Brian Kenny: In the eyes of Frank Cespedes, the death of the salesman has been greatly exaggerated. And any business that believes a sales force is a vestige of a bygone era, is deluding itself.

I'm Brian Kenny- and this is "The Business"- the official podcast of Harvard Business School.

Frank Cespedes

Frank Cespedes is a Senior Lecturer of Business Administration at HBS. But before he came here to teach strategy, he ran a business for twelve years—where he had to meet payroll and SELL. Frank is a firm believer that a company's big picture strategy should be linked with the nitty gritty of its sales. No matter how hard he looked, he couldn't find a good book that gave a framework for how to accomplish this, so he went ahead and wrote one. It's called: "Aligning Strategy and Sales."

The book opens with the professor's appreciation of one Cincinnati-born entrepreneur whose name- and product-- you may recognize:

FC: Thank you very much it was my pleasure and my honor to be here.

(Radio Ad)

“Remember when American beer lovers had to choose between mass-produces domestic beers and imports? Then, Samuel Adams Boston Lager began a micro-brewery revolution.

I’m Jim Koch- You may think I’m just a golden-throated pitch man, but I’m not.

What I am, is the brewer of Samuel Adams Boston Lager. I first brewed Samuel Adams nine years ago to prove that I could make a world class American lager.

Today, microbrewers like Samuel Adams are making great beer. Sure, we’re small, compared to the giant mass-produced American breweries.

They spill more beer than I make all year.

That’s the nature of a microbrewery like Samuel Adams.

Quality, not quantity.

BK: A little self-deprecation goes a long way. Jim Koch presides over Boston Beer Company, where he cooked up the first Sam Adams beer. In the beginning, the thought of walking into a bar to convince the manager to buy his craft beer scared him to death. You know, I think I may have seen some of that fear first-hand—because I can recall being a bartender in Harvard Square back in the late 1980s, and in the door in this college bar walked this earnest-looking young guy, a little old for that bar, wearing a suit and tie, and he’s carrying this case in his hand- one of those travelling sales cases- plopped it up on the bar, opened it up, and inside were jars of barley and hops and different colored beers. And, it turned out it was Jim Koch. And he said “I’m here to show you why I make the best beer you’re ever going to taste.” And darned if he wasn’t right, and, again, he may not have come there to sell, but within about ten minutes, he had all the bartenders in the restaurant lined up and he was teaching us about craft beer.

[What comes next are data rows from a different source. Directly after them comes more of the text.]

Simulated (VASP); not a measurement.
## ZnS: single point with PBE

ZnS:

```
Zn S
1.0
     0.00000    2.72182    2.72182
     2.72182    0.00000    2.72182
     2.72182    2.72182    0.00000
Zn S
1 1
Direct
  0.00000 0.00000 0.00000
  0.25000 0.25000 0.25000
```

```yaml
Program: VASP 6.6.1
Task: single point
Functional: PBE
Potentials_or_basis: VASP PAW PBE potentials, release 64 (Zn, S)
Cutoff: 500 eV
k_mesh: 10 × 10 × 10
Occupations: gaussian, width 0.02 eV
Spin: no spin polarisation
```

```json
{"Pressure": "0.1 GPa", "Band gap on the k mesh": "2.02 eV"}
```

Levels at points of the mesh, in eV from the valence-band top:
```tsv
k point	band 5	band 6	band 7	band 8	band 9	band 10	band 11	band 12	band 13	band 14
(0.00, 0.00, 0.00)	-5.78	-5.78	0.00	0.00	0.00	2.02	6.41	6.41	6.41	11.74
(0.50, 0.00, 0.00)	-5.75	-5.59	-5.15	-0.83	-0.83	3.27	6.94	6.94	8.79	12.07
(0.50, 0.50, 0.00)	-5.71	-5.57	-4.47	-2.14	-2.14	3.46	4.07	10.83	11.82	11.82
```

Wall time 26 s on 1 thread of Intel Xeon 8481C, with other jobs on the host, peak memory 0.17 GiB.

Believe it or not, Jim Koch says he spends more time today selling than doing anything else. And Frank Cespedes has high praise for that kind of thinking:

FC: Jim is a good example for a couple of reasons. One is his background is quite interesting. He has three degrees from Harvard, but to his credit he overcame handicaps. A law degree, undergraduate degree, business school degree. After graduating from HBS, went to work for the Boston Consulting Group for seven years, so he has his analytical bona fides, but as Jim says in the book he has found selling to be among the most intellectually challenging activities there is in business and to quote him, “certainly more challenging than anything I ever did at BCG.” Jim deserves the accolades first for recognizing that, but more importantly for executing on it consistently over 30 years.

BK: Actually, (he) didn’t like sales at first when he started out. He found that distasteful.

FC: He certainly learned in a hurry didn’t he?

BK: Yes, he sure did.

FC: You don’t become a billionaire simply by staying away from what doesn’t taste that good.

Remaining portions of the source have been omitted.